Applications autoscaling strategy in Kubernetes

Published in

The Startup

11 min readApr 22, 2020

With all the cloud providers giving us more and more abilities to precisely control the level of resources for our applications infrastructure, we still need to define (closely monitor and control) how much CPU, RAM and I/O our system needs and pay only for the just enough. And what about resilience? How to not overpay for stability? How to control the budget and not breach SLA? What would define scalability bottlenecks and how to find them in advance?

Before we dive deeper into the problem of application scaling, we should understand where this problem comes from…otherwise, we won’t find the correct conclusions!

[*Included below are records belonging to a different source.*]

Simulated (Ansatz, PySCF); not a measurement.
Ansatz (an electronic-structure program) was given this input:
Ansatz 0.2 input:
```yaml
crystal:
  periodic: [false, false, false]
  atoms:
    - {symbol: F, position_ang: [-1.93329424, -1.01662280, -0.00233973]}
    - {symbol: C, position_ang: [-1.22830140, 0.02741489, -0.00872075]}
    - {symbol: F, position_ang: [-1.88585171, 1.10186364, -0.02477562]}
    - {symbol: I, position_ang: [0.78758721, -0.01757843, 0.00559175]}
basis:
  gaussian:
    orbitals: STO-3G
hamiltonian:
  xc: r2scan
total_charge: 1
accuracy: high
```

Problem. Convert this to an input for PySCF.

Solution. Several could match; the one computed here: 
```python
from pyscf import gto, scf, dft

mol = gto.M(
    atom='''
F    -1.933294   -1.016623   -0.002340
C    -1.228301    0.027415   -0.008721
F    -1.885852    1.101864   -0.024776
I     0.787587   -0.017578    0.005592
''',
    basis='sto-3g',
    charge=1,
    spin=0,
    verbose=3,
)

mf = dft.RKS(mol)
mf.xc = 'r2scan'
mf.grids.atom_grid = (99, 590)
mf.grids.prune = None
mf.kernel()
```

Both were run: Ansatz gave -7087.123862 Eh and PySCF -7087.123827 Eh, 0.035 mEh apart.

Reasons to autoscale are economical

The load profile of any application for the Internet is almost certainly not constant over a significant period in a time cycle (hour, day, week) and changing from time to time(after updates, new underlying infrastructure). Keeping this in mind, everyone wants to save some money when the cloud “hardware” is doing not as much work as on top of the incoming requests chart hill.

Let’s call “requests” all the jobs that can be executed by an application deployed in a Kubernetes(or any other) cluster — HTTP requests, queue consumption, and others. This also can be known as throughput.

The main objective for autoscaling is to introduce as small delta between Available and Used resources as possible at any moment in time of the system’s life cycle. In Kubernetes, there is also the intermediary objective, which is to keep delta between Requested and Used and Available and Requested resources on minimum.

If the deltas are equal to 0, that means there is no budget overhead on resources that are not in use.

Methods of autoscaling

Let’s consider four available types of scaling:

Vertical for nodes: the process of changing resources on each of the Kubernetes nodes
Horizontal for nodes: the process of changing the number of nodes in the cluster
Vertical for pods: the process of changing the amount of resources requested/allocated for a pod
Horizontal for pods: the process of changing the number of pods for a specific deployment of an application

By “autoscaling” we should imply ability of the system to automatically adjust (with help of some script or a programm) specific parameters based on some inputs, metrics, rules.

With Kubernetes, I believe it’s going to be hard or even won’t make sense to have only one method of autoscaling to achieve any decent economic result without any significant risk of having issues in the production system performance. So, in the picture below, I’ve illustrated how different parts of the ecosystem should depend on each other in a sort of loop.

For someone, I would imagine, the budget that can support the entire infrastructure, is semi-unlimited so you can scale your application semi-infinitely…but in real life, that’s either rare or not a realistic case. Also, please read the part of the article about “The Universal Scalability Law” which can plant some seed and explain why a system can’t be scaled limitless.

Let’s try to do our cause-effect analysis in this loop and understand how any adjustment of one parameter should affect the others.

(0). Maximum Pod Size = F(Pod Quality)

In general, I consider that the maximum amount of resources(CPU, RAM) to be given to any pod should be determined by the results of load testing and satisfy the condition of the Best Resource Efficiency. From the chart, you can see that at some point, further resources allowance increase won’t be as efficient as spinning up a new pod and giving these resources to this newly created pod.

Maximum Pod Size is a function of Pod Quality, which defines how much resources should be maximum given to a pod limited by the Best Efficiency condition.

(1). Pod Size = F(Requests Per Second)

Pod Size is a function of Current Load/Requests Per Second on the application but limited by Maximum Pod Size. It defines how much resources is needed for a pod to successfully process the current load/throughput.

Practically, adjusting Pod Size in your cluster can be done by Vertical Pod Autoscaller(VPA). The VPA can monitor some metrics (that represent the current number of requests or system load)and modify pods resources(requests/limits) based on some formula or simple rules. The upper limit for this modification should be the Best Efficiency Point.

(2). Pods Count = F(Requests Per Second)

Pod Count is a function of Requests Per Second and defines number of pods required to process successfully the current load (number of requests)

Horizontal Pod Autoscaler can do this for you and change the number of pods based on given metrics that should effectively represent current system load, throughput, or number of Requests Per Second

(3). Network I/O = F(Pods Count)

If you have many pods and applications in your cluster, you should keep an eye on the network between nodes and make sure its performance (bandwidth, throughput, latency, etc) is efficient and can support the communications needed for the application’s operational mode.

Network I/O is a function of Pods Count and defines the required network performance between nodes with the current pods layout on the nodes.

Pods layout is an interesting topic and to be discovered in one of the following paragraphs.

(4). Node Size = F(Network I/O)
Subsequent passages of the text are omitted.